Nate Bowling moderated a Connect Now panel exploring how diversity and community outreach can be better addressed in the real estate industry.

“These are extraordinary times,” Nate Bowling, a Tacoma, Washington-based teacher, writer and podcaster said at a panel called “Building a Community and Taking a Stand” at Inman Connect Now on Tuesday.

Bowling, a seasoned Inman Connect speaker, moderated the panel exploring how diversity and community outreach can be better addressed in the real estate industry. Dave Jones, owner/manager of Windermere Abode in Tacoma, and Jasmyn Jefferson, principle managing broker of Windermere Professional Partners-Tacoma, both spoke during the panel about real estate agents’ responsibility to make the profession more inclusive and activist-based.

Nate Bowling

“I want to just own something that’s very apparent to anyone watching,” Bowling noted. “That we are three Black Americans who are working in predominantly white career fields.”

Bowling went on to ask Jefferson and Jones what they thought were some of the implications of the lack of diversity in the real estate industry.

Jones pointed out that 80 percent of National Association of Realtors (NAR) members are white, according to the NAR’s 2020 member profile. Hispanics/Latinos make up 10 percent, Blacks make up 6 percent and Asian/Pacific Islanders make up 5 percent of members.

Dave Jones

“To me, that’s an over-representation of white people,” Jones said. “I’m not a math major, but that is an over-representation.”

“It starts from within,” he added. “You have to educate yourself on why this is happening.”

Jefferson noted that the pattern of white real estate professionals primarily working with other white people, both in terms of growing the profession and in terms of working with clients, creates an exclusionary culture where specific demographics then face great challenges in becoming educated about real estate.

“Within Tacoma public schools, you don’t see the option of real estate as a career, and this is one of the career opportunities where there’s no limits to the amount of money you can make,” Jefferson said. “When it comes to wealth equity, we’re not offering classes about that and generational wealth building. We don’t use that as a community outreach as an industry. It’s primarily Black Realtors who are going out and doing that, it’s not a broad-reaching topic.”

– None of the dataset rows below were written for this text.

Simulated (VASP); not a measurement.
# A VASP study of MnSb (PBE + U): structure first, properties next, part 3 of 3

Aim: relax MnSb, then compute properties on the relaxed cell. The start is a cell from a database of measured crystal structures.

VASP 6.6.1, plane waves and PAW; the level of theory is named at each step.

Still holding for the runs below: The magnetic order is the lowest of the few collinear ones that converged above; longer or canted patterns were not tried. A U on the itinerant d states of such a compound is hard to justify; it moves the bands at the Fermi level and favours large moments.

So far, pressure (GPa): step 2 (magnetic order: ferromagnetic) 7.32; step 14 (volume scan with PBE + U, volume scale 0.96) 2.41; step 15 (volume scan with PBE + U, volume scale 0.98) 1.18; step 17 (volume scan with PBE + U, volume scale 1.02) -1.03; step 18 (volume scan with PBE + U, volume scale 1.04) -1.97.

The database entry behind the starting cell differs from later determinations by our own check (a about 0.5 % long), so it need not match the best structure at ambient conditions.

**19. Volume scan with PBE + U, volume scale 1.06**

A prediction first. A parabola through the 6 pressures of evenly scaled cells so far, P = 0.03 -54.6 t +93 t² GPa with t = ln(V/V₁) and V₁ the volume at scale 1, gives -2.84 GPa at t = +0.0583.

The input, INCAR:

In order to increase the diversity in the profession, Jones said, there need to be more diverse leaders in the profession. And, although diversity initiatives are a good start, Jones noted that brokerages need to strive to achieve concrete numbers of increased diverse individuals in the industry to back up those initiatives.

In regards to the recent resurgence in the Black Lives Matter movement, Jefferson and Jones noted that now is the time for non-Black real estate agents to educate themselves and become inspired to take action.

Jasmyn Jefferson

“Unfortunately, my expectation is low,” Jefferson said. “I would like to see more, and this time around, I am seeing a little bit more and that’s given me a little more pause. But it’s par for the course.”

“I think right now it provides an opportunity to shed light,” Jones added. “But also, it’s not our work to do this. That’s like asking a wife that’s being beaten to change her husband. No, you can speak out and say ‘I’m impacted by this man that’s beating me, but that man has to change.'”

As for those who are skeptical about using their platform as a Realtor to become an active advocate for diversity (rather than just staying in the industry to make money), Jefferson and Jones said the time will come for those individuals when they’ll need to decide what kind of person they want to be in the profession.

“Do you, but just know that the world is changing,” Jones said. “You’ve got to reflect on yourself. If nothing else, do yourself the favor of reflecting on where you stand on all this and actually do some intake instead of standing your ground in white supremacy and your white privilege, or perceived power that you have.”

“It’s a side,” Jefferson said. “You’re either going to do something within yourself where you’re going to get involved in the community. Or you’re just going to not do anything and you’re going to just make money, and if that’s what you want to do, do that. My biggest request is don’t fake the funk.”

However, Bowling also issued a word of caution to complacent real estate professionals about the demands of the future homebuyers who are currently his own students in the classroom.

“The generation of people who are coming up and are going to be the future consumers of real estate and looking for brokers and agents, they’re going to want justice,” Bowling said. “It is not transactional to them — it is community to them. And so, if you’re trying to sell a house to a Zoomer, and you’re silent on matters of justice, that Zoomer is going to find somebody who’s not.”

The conversation ended with Jones and Jefferson agreeing that in order for real change to take place in the real estate industry, leaders in the profession need to take the helm through education and increased accessibility.

“Management, owners: You are the leader of all the confused people,” Jefferson said. “They’re looking at you. In addition to increasing the diversity, what are you doing to enrich your knowledge base on these topics?”

“Individual owners: Start with yourself first,” Jones said. “The minute you start doing this work, you’re going to face extreme backlash. Then educate your family, and then your community, and then your industry.”